Hot Stamper Pressings of Rubber Soul Available Now

This review was originally written in 2015.


We are so excited to tell you about the first of the Heavy Vinyl Beatles remasters we’ve played! As we cycle through our regular Hot Stamper shootouts for The Beatles’ albums we will be of course be reviewing more of them*. I specifically chose this one to start with, having spent a great deal of time over the last year testing the best vinyl pressings against three different CD versions of Rubber Soul.

The short version of our review of the new Rubber Soul vinyl would simply point out that it’s awful, and, unsurprisingly, it’s awful in most of the ways that practically all modern Heavy Vinyl records are: it’s opaque, airless, energy-less and just a drag.

I was looking forward to the opportunity to take Michael Fremer, the foremost champion of thicky vinyl, to task in expectation of his usual rave review, when to my surprise I found the rug had been pulled out from under me — he didn’t like it either. Damn!

MF could hear how bad it was. True to form, he thinks he knows why it doesn’t sound good:

As expected, Rubber Soul, sourced from George Martin’s 1987 16 bit, 44.1k remix sounds like a CD. Why should it sound like anything else? That’s from what it was essentially mastered. The sound is flattened against the speakers, hard, two-dimensional and generally hash on top, yet it does have a few good qualities as CDs often do: there’s good clarity and detail on some instruments. The strings are dreadful and the voices not far behind. The overall sound is dry and decay is unnaturally fast and falls into dead zone.
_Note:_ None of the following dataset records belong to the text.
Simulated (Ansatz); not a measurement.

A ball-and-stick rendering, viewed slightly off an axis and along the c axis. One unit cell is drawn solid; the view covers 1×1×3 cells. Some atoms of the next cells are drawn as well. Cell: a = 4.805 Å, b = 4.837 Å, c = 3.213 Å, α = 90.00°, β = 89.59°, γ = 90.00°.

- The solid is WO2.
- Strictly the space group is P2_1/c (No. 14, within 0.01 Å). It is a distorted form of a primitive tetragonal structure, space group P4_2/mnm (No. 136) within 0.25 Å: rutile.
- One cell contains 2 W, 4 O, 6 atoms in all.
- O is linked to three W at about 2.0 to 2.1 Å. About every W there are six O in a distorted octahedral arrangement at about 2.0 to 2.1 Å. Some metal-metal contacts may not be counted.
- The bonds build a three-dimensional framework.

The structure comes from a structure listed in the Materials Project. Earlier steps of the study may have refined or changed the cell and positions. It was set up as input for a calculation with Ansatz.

It strikes me as odd that the new vinyl should sound like a CD. I have listened to the newly remastered 2009 CD of Rubber Soul in stereo extensively and think it sounds quite good, clearly better than the Heavy Vinyl pressing that’s made from the very same 16 bit, 44.1k remixed digital source.

If the source makes the new vinyl sound bad, why doesn’t it make the new CD sound bad? I can tell you that the new CD sounds dramatically better than the 1987 CD I’ve owned for twenty years. They’re not even close. How could that be if, as MF seems to believe, the compromised digital source is the problem?

Lucky for me I didn’t know what the source for the new CD was when I was listening to it. I assumed it came from the carefully remastered hi-rez tapes that were being used to make the new series in its entirety, digital sources that are supposed to result in sound with more analog qualities.

Well, based on what I’ve heard, they do, and those more analog qualities obviously extend to the new Rubber Soul compact disc. At least to these ears they do.

It’s possible my ignorance of the source tape allowed me to avoid the kind of confirmation bias — hearing what you expect to hear — that is surely one of the biggest pitfalls in all of audio and a pit that Fremer falls into regularly.